Can't beat the chicken salad subs for $2.50 each. Some chips and a six pack to complement them and we are off pursuing firewood.
At Wheelabout Road, we take the branch in the road to the right this time, towards Bubba's house for firewood. The left branch delivers you to the Moonville Tunnel.
As we are dismounting in front of Bubba's to inspect the $10.00 stacks of wood, Bubba and his pal show up; they were on their way to Lake Hope for some night fishing.
Both Bubba and his pal were very friendly and engaged us in conversation as we heaped up Gas Guzzler's GSA with a mountain of wood - and Rokstrap it down.
They mentioned to us also about the motorcyclist deer strike last night. In these parts, everyone hears everything and knows everyone.

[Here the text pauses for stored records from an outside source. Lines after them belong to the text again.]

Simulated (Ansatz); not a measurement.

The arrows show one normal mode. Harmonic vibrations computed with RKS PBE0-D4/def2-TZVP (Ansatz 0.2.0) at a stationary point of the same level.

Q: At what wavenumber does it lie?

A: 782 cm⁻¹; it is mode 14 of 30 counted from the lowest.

I get a laugh when they respond to us buying food and beer back at the old market. They said "they are way overpriced there, I don't foo wit em'."
They would loose their minds if they had to spend their money up north in the Detroit area. They don't know what sticker shock is.
With the fire crackling and illuminating our campsite, we enjoyed our dinner and suds, while recollecting the days events - and discussing tomorrows.
Tomorrow we break camp and ride !!
All packed up and ready to roll, I took off a few minutes ahead of Scott and Jim so I could run down to Lake Hope and see what kind of photo opportunities this brisk fall morning afforded me.
We would meet at Hope Furnace, which I also wanted to snap a picture of before leaving, right at the base of the hill after descending from the ridgeline.
Route 278 is another wonderful road and delivers you into and out of Lake Hope State Park and along Lake Hope itself.
Just as I suspected; an enchanting veil of mist still lingering along the surface due to the colder ambient air as compared to the warmer water temperatures. Score !
This is my favorite, with the lily pads and vegetation sticking up out of the dark placid water in the forefront.
Then over to the old Hope Furnace to hook up with the others.
Today is Sunday and we have to arrive home this evening - as Monday it is back to work.
We are going to use up the balance of the day and take the long way home. We have to head Northwest, but first, some more Southeasterly riding is in order.
We wandered along country back roads and occasionally a gravel road, all at a more or less leisurely pace enjoying the tranquil landscape. On a nice curvy road, wicking it up for a moment - would sometimes be in order.
We did maintain a Southeast trajectory towards Marietta though. There are always old and interesting things to look at on these back-roads of rural America: dilapidated barns and buildings, farms and animals, pastures and fields.
You continually pass small cemeteries coupled with a quaint, white, one room church. I can't help but wonder, in how many of these little buildings does god really exist, or to go further, would he be more apt to exist in these seemingly humble structures vs. the glamorous mega churches that are filling the country.
We came upon the "Triple Nickel" from Route 550 and indulged in the joy ride all the way down to the Ohio River and Route 7. You are so active on 555 that it is hard to get much for pictures with a point and shoot. The proper tool for this stretch of asphalt is a GoPro. I managed to get a few pics though. Sharp curves at the top of hills are always fun, especially one handed and in the wrong gear taking a picture.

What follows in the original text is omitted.